By this time I'd had just about enough of talks about difficult things one can desire to do with Lisp and databases. Fortunately it was lunchtime, so I got a chance to refuel and to talk with others. Nikodemus and Rudi had a long discussion about extensible streams (a topic that Jörg Höhle and I chatted briefly about later), and I think it was at this point that I talked to Lutz Euler about vectorization and x86-64 stuff. There were plenty of people I would have liked to chat to longer or indeed at all, and failed to; such is life.

The next talk, Common Lisp in a high-performance search environment was from Martin Cracauer of ITA software. As he started talking about the size of the database and the search space for the problem of finding an optimal price for travelling between A and B, my heart sank, but I was soon relieved as we neatly avoided another talk about interfacing to databases and instead heard a discussion about some impedance mismatches between Common Lisp and really high performance: things such as structures having header words (for type and length information); arrays of structures necessarily being arrays of pointers; the tag bits in a lisp object necessarily restricting the range of an unboxed integer, and so on. He then talked about the various ways in which ITA uses Common Lisp to solve these problems: using CMUCL's system-area-pointer; going beyond that and punning fixnums as pointers to word-aligned data (which works because of the tag bits); and discussing features of the Lisp compiler underlying CMUCL which assist (such as being able to do full untagged 32-bit arithmetic within function boundaries). He did also assure the audience that there were applications in use and development at ITA that do use more traditional CL style, with CLOS, functions, conditions, and so on.

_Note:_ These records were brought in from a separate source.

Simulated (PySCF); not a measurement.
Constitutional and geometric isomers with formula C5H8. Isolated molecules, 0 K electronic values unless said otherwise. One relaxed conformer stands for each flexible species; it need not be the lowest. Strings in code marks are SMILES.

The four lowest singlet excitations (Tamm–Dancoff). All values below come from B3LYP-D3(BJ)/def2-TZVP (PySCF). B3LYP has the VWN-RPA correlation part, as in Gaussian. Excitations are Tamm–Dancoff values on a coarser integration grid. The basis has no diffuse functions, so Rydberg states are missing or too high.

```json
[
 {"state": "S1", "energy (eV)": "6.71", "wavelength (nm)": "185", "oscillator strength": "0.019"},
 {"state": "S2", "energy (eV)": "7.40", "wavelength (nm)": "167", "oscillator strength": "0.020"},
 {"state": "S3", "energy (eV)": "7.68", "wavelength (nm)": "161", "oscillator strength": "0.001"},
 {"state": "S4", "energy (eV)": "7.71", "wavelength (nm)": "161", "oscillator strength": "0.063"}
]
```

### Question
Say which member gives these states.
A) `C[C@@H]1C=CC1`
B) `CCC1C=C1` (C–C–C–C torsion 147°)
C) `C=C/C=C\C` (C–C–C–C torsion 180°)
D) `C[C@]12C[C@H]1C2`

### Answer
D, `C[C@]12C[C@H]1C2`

cl-muproc: Erlang-inspired multiprocessing in Common Lisp from Klaus Harbo did more-or-less what it said on the tin: it was an embedded language for doing Erlang-inspired multiprocessing in Lispworks. It built on the provided concurrency of the underlying Lisp, so it suffers in comparison with Erlang's processes as each Lisp process is relatively heavyweight, but the basic demos that we were given looked quite like the Erlang demos most of the audience had already seen.

The final talk of the day, SigLab: a Lisp-based signal and image processing and modeling facility, was given by David McLain, and it was worth the journey in itself. SigLab is an embedded language for describing and implementing signal processing networks; it wraps various platform libraries and provides an exceedingly slick environment; the textual (code) representation is primary, but it provides very good visualization of both the network and its results when applied to given signals. Some of the examples used to demonstrate it were good fun, too. Also mentioned in the talk was a differential equation for the ear's frequency response, which I need to check out; it's claimed to be a damped oscillator with a spring constant proportional to 1+γ<y²>. (I mostly want to know if this is a first approximation, or if there are mechanical reasons to believe this beyond the fact that it must be something like that to stop the ear exploding). If there were video of the presentations available, this one would be the one to download; I don't know if there is, though.

And then it was all over bar the dinner and impromptu demos. I found a lutenist and demoed the tablature editor (based on climacs) developed for the ECOLM project. Later, I gather I got quite a crowd to look at gsharp (favourite comment: "it has keyboard macros; shame it doesn't scroll and it doesn't print"); I was concentrating too hard on not causing a lisp error to notice, as I had foolishly disabled the debugger in the image I was using. David Lichteblau's eclipse-in-cloak-on-sbcl demo is both cooler and more useless than even a score editor which can't print or export, though, and he also got a good audience. Later, I also finally got to see beirc and closure integrated and usable, hidden in the fog of one or two too many beers.

And then it really was all over, and after a short train ride through Hamburg (I didn't even get to see the river) I was back in the UK and to reality. Next year, ILC in Cambridge.